Keats’ Poetic Content

 

-        Keats successfully explored a variety of poetic forms during his brief career: the sonnet, the ode, the epic, the elegy.

-        In each of these forms he experimented with different poetic devices in search of many effects.

-        In some poems he luxuriates in a dreamy escape from the depressing realities of his life by massing delightful sensations in highly sensual poems. In these poems he frequently pictures a happiness that the world can never give him.

-        In other poems he confronts the truth of human suffering with compassion and intelligence.

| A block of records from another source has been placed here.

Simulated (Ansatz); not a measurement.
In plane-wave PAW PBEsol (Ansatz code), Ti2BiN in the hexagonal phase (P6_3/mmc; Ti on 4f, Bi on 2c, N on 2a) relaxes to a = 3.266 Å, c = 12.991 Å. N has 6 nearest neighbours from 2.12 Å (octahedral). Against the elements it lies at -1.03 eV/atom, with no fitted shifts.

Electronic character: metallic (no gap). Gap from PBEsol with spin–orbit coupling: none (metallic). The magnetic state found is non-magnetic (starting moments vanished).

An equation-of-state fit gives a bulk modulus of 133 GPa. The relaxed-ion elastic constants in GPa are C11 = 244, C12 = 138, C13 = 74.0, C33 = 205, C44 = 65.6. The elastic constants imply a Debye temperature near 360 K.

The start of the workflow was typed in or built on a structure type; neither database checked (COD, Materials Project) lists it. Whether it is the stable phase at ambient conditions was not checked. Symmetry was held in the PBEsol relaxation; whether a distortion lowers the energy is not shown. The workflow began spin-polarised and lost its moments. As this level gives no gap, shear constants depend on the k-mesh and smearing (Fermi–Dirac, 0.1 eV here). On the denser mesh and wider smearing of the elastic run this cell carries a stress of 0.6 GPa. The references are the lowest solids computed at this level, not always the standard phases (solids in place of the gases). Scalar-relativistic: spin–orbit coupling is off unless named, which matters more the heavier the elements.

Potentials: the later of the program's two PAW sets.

-        Keats possessed a speculative mind which energetically explored the paradoxes of existence even though he felt certain that he would never find any solid lasting answers to his questions.

-        He felt imaginative sympathy for opposing positions in any argument, so he could argue each side with equal eloquence. In his greatest poems, opposite visions of life seem poised in perfect balance.

-        Natural longing for a better world, a happier existence, or more perfect love are balanced by a recognition that life is finite and brief.

-        For him natural fulfillment may overcome the fact of our mortality.

 

Keats’ Poetic Voice:

 

-        Keats’ poetic skills rival Shakespeare’s. In his poetry the language achieves remarkable effects.

-        He uses a regular end-stopped line, but they are filled with concrete sensual details and musical effects.

-        Keats makes extensive use of rhyme, but he also uses subtler musical devices like assonance and alliteration. Assonance is a similar vowel sound recurring in a line or successive lines; alliteration is a similar consonant sound being used throughout a line.

-        Keats loved to make his lines as intense as possible but still exercise absolute control.  He said, “Poetry should surprize by a fine excess…” Frequently, his poems mass imagery and enriched language to describe objects in repose. His goal may be to juxtapose aspects of the eternal with the flash of passing life.

-        Another device that Keats loved to use was evoking two or more senses simultaneously in one image. For instance, throughout “Ode to a Nightingale” Keats compares the sound of the nightingale’s song to a variety of sensual responses: drinking deep a “draught of vintage”, flight to a realm of ‘verdurous glooms’, a magic window opening ‘on the foam of perilous seas’. He will mix senses in specific images as well: ‘embalmed dark’, ‘tender is the night’.

 

Creative Writing ala Keats

 

-        Write a description of an object in repose, like a tree or a hill, or the façade of a church or school. However, you need to use the most elaborate and active language possible in your lines.

-        Fill your description with verbals: use participles and gerunds instead of adjectives and nouns.

-        Try to use poetic devices like rhyme, alliteration and assonance in your poem.

-        See if you can intensify the sense experience by using words which evoke one sense in the service of a word from a different sense: “the embalming darkness”.

-        Describe the object, but allow it to come alive in your imagination and take you wherever it wants you to go.